As the CMOS volatile memory (SRAM or DRAM) technology is improved, many types of high-density memory cell repair methods have been introduced. These are laser fusing, electrical poly fusing, ONO antifuse, CMOS antifuse and so on.
Poly and metal fusing with laser instruments have widely been used in most of the memory manufacturers'. These, however, are not only very expensive, but have a limitation that they can only be done on wafer test, and that they are impossible to use at final test after packaging. Antifuse based on anti-fusing thin oxide between two electrodes has more reliable pre-/post-breakdown characteristics and has been adopted successfully in some commercial circuits, that is, the via antifuse used in the field programmable gate array (FPGA) from Actel, and the oxide-nitride-oxide (ONO) antifuse in DRAM from Hynix. But they are not directly applicable to standard CMOS products because of their incompatibility with standard CMOS process technology.

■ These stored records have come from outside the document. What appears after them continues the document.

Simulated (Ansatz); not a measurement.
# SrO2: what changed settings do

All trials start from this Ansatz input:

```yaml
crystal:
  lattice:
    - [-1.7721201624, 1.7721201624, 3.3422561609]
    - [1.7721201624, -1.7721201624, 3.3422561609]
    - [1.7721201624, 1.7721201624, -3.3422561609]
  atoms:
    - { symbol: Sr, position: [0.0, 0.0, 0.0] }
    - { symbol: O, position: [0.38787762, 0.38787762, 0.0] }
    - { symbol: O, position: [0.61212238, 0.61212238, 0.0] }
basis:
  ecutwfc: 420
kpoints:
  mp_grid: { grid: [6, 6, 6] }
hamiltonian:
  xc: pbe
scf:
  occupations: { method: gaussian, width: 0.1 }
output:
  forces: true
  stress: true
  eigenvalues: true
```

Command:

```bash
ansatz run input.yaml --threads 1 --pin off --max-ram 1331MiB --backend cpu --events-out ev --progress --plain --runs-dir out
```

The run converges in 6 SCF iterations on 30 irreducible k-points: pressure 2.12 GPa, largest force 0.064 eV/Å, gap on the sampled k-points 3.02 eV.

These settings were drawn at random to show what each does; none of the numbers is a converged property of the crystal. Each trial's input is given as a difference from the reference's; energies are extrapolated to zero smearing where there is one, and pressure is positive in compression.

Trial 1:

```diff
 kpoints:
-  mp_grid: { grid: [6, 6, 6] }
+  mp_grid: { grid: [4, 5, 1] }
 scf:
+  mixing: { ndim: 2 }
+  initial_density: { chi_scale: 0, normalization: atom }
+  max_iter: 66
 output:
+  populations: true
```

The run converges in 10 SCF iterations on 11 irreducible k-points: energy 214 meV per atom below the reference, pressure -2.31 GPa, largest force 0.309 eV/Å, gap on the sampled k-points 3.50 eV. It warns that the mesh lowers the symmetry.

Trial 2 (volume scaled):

In this thesis, I propose novel CMOS antifuse one-time programmable (OTP) ROM structure which is fully compatible with standard CMOS process and its application circuit, named, the 3-transistor cell CMOS OTP ROM array. The 3-T cell CMOS OTP ROM array is composed of only three nMOS's. They are an nMOS antifuse, a high-voltage blocking nMOS and a cell access transistor. And this cell occupies very small chip area per 1-bit $(<10\mu^2 \MVAT ANAM 0.18\mu technology)$. The CMOS OTP ROM array using the antifuse based on permanent breakdown of MOSFET gate oxide is fabricated and characterized with several standard CMOS processes such as TSMC 0.18㎛, ANAM 0.18㎛ and ANAM 0.25㎛ process technologies. Most of all, the 64-kb OTP ROM, which is fabricated with ANAM 0.18㎛ process, its measurement results show that the 3-T OTP ROM structure is well applicable to high-density embedded program ROM for micro-controller units, one-time programmable configuration memory for FPGA, and several types of embedded memory for general or special purpose digital logics. The experimental results show that the proposed structures can also be a viable technology option as a high-density OTP ROM array for modern analog circuits as well as digital program ROMs. The CMOS OTP ROM can also be used for many other analog circuit applications such as CMOS RF circuits, CMOS OP Amps, and ADCs and DACs requiring on-chip trimming ROMs to compensate for the process variations, device mismatches and so on.
The single poly CMOS EEPROM, which uses the gate tunneling phenomenon during programming and erasing, is very useful non-volatile memory for CMOS embedded system because of its multiple times of re-programmable property and its compatibility with standard CMOS process. In this thesis, I propose the structure of novel single-poly CMOS EEPROM, which is programmed and erased with Fowler-Nordheim tunneling phenomenon, and measure the important properties of threshold voltage changes with ANAM 0.35㎛ technology, that is, the I/O cell process of ANAM 0.18㎛ technology.